The coal industry is beset by regulatory slings and arrows threatening to cripple this once vibrant industry. These assaults, however well-intentioned some may be, won’t do anything to reduce air pollution or change the world’s climate.
In a 2008 San Francisco Chronicle editorial board interview, presidential candidate Barack Obama remarked, “If somebody wants to build a coal-fired power plant, they can. It’s just that it will bankrupt them. Under my plan electricity rates would necessarily skyrocket.”
That’s one promise he has kept. Since assuming the presidency, Obama has waged a sustained war on coal.

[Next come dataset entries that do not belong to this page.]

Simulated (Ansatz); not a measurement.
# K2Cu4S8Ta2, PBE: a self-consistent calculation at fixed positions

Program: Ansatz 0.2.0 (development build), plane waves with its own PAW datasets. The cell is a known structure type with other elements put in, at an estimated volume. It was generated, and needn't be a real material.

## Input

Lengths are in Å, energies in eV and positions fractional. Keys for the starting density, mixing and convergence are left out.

The Obama administration’s misguided focus on reducing greenhouse gas emissions in order to prevent a theorized climate change catastrophe is forcing the closing of coal-fired power plants and the coal mines that supply their fuel. The president’s climate obsession is bad for the economy, threatens electric power reliability and affordability, and will do nothing to prevent climate change, an impossible goal.
The coal mining industry has been contracting in fits and starts for a couple of decades. New mining techniques and technologies, combined with natural gas supplanting coal as a source of fuel for new electric power plants, have caused a loss of jobs in the coal country.
The industry’s gradual decline, however, became a steep fall after Obama became president. According to Energy Information Administration (EIA) data, coal supplied 48 percent of the nation’s electricity in 2007, and 39 percent in 2014.
A report by the American Action Forum (AAF) details the devastating impact Environmental Protection Agency regulations have had on the coal mining industry. As a result of Obama’s anti-coal policies, 30.7 percent of the coal miners in Kentucky have lost their jobs since 2008, and mining in Wyoming suffered a 2.8 percent employment decline.
In the early 2000s, high natural gas prices brought a resurgence in interest in coal-fired power plants. Numerous older plants slated for retirement were refurbished and relicensed, and 151 new coal-fired plants were proposed or began construction between 2000 and 2007. As natural gas prices fell in the wake of the fracking revolution, some of those projects were canceled, but what really caused the industry to hit the brakes was Obama’s war on coal. Of the 151 plants under construction or planned in 2008, only 22 have come online. By contrast, 104 projects were canceled or placed on hold, with the remaining 25 still in the planning stage.
A 2011 National Energy Technology Laboratory report projected zero new coal-fired electric plants would come online after 2018.
New and existing regulations have been made more stringent by Obama and have caused the premature closure of dozens of U.S. coal-fired power plants. EIA reports between 2009 and 2014, 265 coal-fired power units, at dozens of power plants, ceased operations. Those closures took more than 28 gigawatts of electricity offline, enough to power approximately 12.6 million homes.
AAF estimates the closures have cost 39,684 jobs at coal-fired electric power plants, a 28.8 percent reduction in total employment.
Another 60 GW of coal power plant capacity will be retired by 2020 because of existing regulations – enough electricity generating capacity to power about 27 million homes. Other analysts say the toll could be as high as 72 GW because federal agencies have in the past dramatically underestimated the number of power plants closed and electricity taken offline due to regulatory restrictions.
Seventy-two gigawatts is enough to power every home west of the Mississippi River except for households in Texas.
EPA’s proposed Clean Power Plan and ozone regulations would prematurely shutter four times as many coal-fired power plants as have already been taken offline as a result of the Obama administration’s restrictions.
The North American Electric Reliability Corporation, the agency charged with ensuring the reliability of the nation’s electric power system, warns the Clean Power Plan will result in early power plant retirements representing more than 134 GW of generation, which the organization says will threaten the nation’s electric power grid.
How are consumers faring in this war on coal? Despite low natural gas prices and historically low inflation, electric power prices have risen 15 percent since Obama became president. That is a bitter irony: He has consistently claimed he wants to help the poor and middle-income Americans, yet higher energy prices hurt the poor and those on fixed incomes the most.
And all of this pain is for exactly nothing. New clean coal technologies keep these plants from polluting the air with soot, and the closing of coal-fired power plants has no effect at all on Earth’s temperature.
Unfortunately, Obama is not about to let the facts sway him, if history is any guide. It will take a new president and Congress working together to reverse fortunes of the coal industry and electric power consumers.